College friends-turned-co-authors Christopher Haugh and Jordan Blashek will be at the National Writers Series on Sunday, October 18, beginning at 7 p.m. to discuss their debut book, “Union: A Democrat, a Republican, and a Search for Common Ground.” The book was originally published on July 21, and is available for preorder at Horizon Books with a 20% NWS discount.

This is a free, virtual event. Register here. Guest host for the event is American writer and cartoonist Neal Rubin.

In 2016, Jordan Blashek and Christopher Haugh hopped in a car and drove to California. Five cross-country road trips, thousands of miles and countless American faces later, they’re finally putting their adventures to print.

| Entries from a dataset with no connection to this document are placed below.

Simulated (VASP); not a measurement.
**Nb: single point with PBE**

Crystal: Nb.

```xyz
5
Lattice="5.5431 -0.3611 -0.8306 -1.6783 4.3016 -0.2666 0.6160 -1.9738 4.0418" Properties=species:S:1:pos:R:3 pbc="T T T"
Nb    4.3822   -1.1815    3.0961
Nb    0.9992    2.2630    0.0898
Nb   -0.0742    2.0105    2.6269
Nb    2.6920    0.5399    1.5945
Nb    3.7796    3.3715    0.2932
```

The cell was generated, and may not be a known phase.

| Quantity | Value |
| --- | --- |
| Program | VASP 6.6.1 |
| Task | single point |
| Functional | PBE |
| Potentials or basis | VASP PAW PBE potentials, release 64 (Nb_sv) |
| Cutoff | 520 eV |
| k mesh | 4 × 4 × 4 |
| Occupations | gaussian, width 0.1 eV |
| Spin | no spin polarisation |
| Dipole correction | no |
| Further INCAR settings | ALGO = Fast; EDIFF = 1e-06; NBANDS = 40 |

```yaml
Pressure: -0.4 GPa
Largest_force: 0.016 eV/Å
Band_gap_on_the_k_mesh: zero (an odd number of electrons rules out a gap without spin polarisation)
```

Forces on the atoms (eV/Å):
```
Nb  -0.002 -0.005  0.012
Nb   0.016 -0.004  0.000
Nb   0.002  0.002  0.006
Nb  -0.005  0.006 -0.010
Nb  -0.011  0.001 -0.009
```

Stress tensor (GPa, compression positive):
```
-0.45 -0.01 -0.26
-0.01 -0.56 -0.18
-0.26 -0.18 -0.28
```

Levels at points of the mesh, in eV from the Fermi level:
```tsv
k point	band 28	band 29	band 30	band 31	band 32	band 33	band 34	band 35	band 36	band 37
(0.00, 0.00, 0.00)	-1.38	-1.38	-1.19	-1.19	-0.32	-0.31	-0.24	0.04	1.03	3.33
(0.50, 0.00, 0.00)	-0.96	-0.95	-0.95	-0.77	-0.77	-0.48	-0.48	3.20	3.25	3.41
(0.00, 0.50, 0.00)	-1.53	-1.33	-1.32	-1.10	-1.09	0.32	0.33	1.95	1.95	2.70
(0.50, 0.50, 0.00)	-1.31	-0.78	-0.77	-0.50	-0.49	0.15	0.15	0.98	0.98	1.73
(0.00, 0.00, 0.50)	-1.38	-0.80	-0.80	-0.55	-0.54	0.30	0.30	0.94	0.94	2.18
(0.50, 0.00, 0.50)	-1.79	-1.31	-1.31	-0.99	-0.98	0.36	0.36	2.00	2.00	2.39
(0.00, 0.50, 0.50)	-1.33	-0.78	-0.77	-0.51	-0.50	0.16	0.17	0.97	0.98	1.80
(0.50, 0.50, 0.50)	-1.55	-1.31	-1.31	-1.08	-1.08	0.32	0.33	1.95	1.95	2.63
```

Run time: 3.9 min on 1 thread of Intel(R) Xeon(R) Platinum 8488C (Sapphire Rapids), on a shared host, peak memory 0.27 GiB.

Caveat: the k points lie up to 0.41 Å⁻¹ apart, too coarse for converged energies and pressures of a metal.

Haugh and Blashek’s debut book, “Union: A Democrat, a Republican, and a Search for Common Ground,” is the culmination of their trans-American travels. But both authors agree the book was much more a product of fortune than formula. In fact, their first-ever trek was nothing but a “lark”: a one-off journey with a single destination. “It was simply just ‘get there,’” Haugh says. “Only on those second and third road trips did we start saying maybe we can do something with this. Maybe we can learn something we can bring back, and maybe there’s something worthwhile to say.”

For this dynamic duo, that worthwhile “something” started in law school, where their paths first crossed. Their friendship, however, is somewhat miraculous: Haugh is a progressive California “long-hair,” while Blashek, a military veteran, is more conservative. With the political divide growing ever deeper, both Blashek and Haugh are quick to acknowledge the complexities involved in maintaining cross-party friendships. “I do think it is far more complicated, far more difficult, to be friends with someone who thinks very differently than you than was true in 2016,” says Haugh, “and I think that’s a lament that a lot of people share.” But, for their purposes, the pair has found they connect far more than they clash. “The things that brought Chris and I together were our shared passions and experiences that created the foundation for a great friendship,” Blashek says. “And we think those things are still shared among most Americans.”

But people can’t always be counted on to share. As such, our work as a nation is far from finished, and both Haugh and Blashek agree that widespread bias—often fueled by an increasingly-partisan press—is a good place to begin. “We had a fracturing of the news and media landscape long before Trump entered the scene,” Blashek says. “One consequence of that fracturing, or democratization, of the news is that the variety of options has revealed just how much the media industry is dominated by biases—some intentional, others subconscious.”

And bias often brews distrust.

“Trust in media has been dropping considerably for decades now,” Haugh says. “When it comes to quality reporting, there’s less and less of it.” As a result, it’s only too easy to “pre-write” the stories that make the most sense to us—about both politics and people—before we’ve fully checked our facts.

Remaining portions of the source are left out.